Who are those people?
From left to right:
A woman teaching geometry from a French bowl, dated to approximately 1309-1316.
Henrietta Swan Leavitt (1868-1921) graduated from Radcliffe college. Her work at the Harvard College Observatory (a job that paid $10.50 a week) was the basis for Edwin Hubble’s work – and her own work later changed the way modern astronomers understand stars – although in her lifetime she was virtually unrecognized.
Jane Stafford (1899-1991) was a chemistry major from Smith College, and a science writer for the Science Service. She was also the president of the National Association of Science Writers in 1945 and the Women’s National Press Club in 1949 and 1950.
Dr. Nancy Roman (1925-present) is an astronomer and advocate for women in science. She was the first female to hold an executive position at NASA as the first Chief of Astronomy in the Office of Space Science where she helped develop satellites like the Cosmic Background Explorer and the Hubble Space Telescope.

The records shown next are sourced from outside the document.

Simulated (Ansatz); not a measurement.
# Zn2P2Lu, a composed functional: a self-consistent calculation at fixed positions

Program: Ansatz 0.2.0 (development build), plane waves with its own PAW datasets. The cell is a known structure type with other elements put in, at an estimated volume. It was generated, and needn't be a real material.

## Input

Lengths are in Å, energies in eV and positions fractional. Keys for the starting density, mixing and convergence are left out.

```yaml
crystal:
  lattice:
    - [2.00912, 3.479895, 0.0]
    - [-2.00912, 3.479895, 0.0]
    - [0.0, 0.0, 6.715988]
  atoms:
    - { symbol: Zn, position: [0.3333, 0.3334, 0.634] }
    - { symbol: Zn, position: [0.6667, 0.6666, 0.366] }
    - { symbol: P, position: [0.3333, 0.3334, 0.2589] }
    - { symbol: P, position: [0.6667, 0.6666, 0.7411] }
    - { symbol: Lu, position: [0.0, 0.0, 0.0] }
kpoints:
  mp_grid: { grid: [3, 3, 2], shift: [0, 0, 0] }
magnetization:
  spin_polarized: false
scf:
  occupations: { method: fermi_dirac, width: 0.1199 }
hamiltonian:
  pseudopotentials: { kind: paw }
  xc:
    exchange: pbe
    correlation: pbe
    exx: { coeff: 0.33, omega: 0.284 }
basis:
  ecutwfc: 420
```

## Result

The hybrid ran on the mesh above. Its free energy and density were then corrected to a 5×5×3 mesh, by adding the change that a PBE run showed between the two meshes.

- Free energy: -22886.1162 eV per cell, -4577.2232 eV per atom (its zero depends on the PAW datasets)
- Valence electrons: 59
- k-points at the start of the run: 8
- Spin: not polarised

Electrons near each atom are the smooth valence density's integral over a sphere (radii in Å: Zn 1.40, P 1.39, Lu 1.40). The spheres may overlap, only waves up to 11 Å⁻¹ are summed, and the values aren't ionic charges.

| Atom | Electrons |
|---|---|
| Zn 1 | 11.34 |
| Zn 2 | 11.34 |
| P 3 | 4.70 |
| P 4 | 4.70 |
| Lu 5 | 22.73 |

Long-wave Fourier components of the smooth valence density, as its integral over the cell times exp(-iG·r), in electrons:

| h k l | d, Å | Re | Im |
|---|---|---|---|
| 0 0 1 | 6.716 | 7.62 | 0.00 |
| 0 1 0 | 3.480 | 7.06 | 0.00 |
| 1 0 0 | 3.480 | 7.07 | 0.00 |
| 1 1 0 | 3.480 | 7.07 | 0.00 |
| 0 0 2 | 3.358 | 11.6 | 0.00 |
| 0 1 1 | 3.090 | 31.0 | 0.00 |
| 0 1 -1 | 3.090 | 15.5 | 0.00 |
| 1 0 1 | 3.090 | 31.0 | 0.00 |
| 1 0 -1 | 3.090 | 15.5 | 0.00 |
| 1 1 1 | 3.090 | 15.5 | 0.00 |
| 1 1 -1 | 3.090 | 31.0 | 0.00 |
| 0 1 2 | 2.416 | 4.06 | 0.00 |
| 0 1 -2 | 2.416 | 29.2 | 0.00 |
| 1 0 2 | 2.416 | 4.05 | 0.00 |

Miss Main Honour was a mathematics major at Auburn University was the first woman to be accepted into Redstone Arsenal’s Cooperative Training Program for students majoring in science and engineering. There were 97 students. 96 of them were men.
Dr. Mae C. Jemison (1956-present) was first African-American woman in space. After her trip to space, she founded several biotechnology companies. She now also works on promoting people of color and women in science.